Argentina's President Mauricio Macri called on business and union leaders to put aside their differences and back his government's planned economic and social reforms in a speech Monday.
Macri pledged his government would maintain "austerity and order in the public accounts," as well as favor employment, reduce taxes, lower inflation, punish corruption and strengthen Argentina's institutions.
"I call on you to achieve basic consensus to draw a roadmap that gives us stability, and deliver a more just and integrated Argentina," he said, addressing an audience of 170 mostly politicians, business executives and union leaders in Buenos Aires.
"We are entering a state of permanent reformism."
However, the 68-year-old president gave no details of how his center-right government planned to carry out its program.
Instead, Macri said, "We have concrete proposals that we will give in the coming months."
Ratings agency S&P raised Argentina's long-term ratings to "B+" on expected economic improvement and said the outlook was stable.
"We expect that higher investment and better predictability in economic policies will sustain moderate but stable economic growth in the next three years," it said.
S&P added that the stable outlook reflected expectations that Macri's government "will have greater political capacity to continue pursuing its economic agendas."
Macri's center-right Cambiemos, or "Let's Change," coalition emerged from mid-term elections last week with a strengthened mandate for its reform program -- but still fell short of an overall majority in Congress, where it depends on alliances with leftist groups to pass laws.
The three axes of the reforms, according to Macri, will be "fiscal responsibility, creating more employment and institutional quality."

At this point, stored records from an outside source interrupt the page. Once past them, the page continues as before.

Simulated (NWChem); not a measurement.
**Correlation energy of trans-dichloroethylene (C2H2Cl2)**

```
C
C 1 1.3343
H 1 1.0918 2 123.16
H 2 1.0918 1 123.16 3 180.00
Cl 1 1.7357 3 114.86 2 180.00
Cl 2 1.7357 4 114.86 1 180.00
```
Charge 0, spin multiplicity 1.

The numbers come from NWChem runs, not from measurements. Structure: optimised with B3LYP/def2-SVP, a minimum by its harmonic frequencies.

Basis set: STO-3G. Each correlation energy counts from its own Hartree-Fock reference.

The speech came as International Monetary Fund (IMF) officials gathered in Buenos Aires to begin a review of the economy, having already recommended that Macri make adjustments to taxation.
Argentina's inflation is currently running at 18 percent, confounding Central Bank efforts to maintain it between 12 and 17 percent this year.
Unions protested against the government's program in the streets surrounding the Kirchner Cultural Center building where Macri was speaking.
Protesters demanded that the government pass an "economic emergency" law that would release increased subsidies to unprotected sectors.
Protest leader Juan Grabois said workers were being excluded from the country's "very biased debate" on the economy.
"We want state policies. But at no time should the basic rights of workers be punctured," one of the leaders of the main CGT union, Hector Daer, told a news conference.
Elected in 2015 on a pledge to reboot South America's third-largest economy, Macri has won praise from the markets as well as the US and key European economies for his efforts to rein in spending after 12 years of Peronist rule.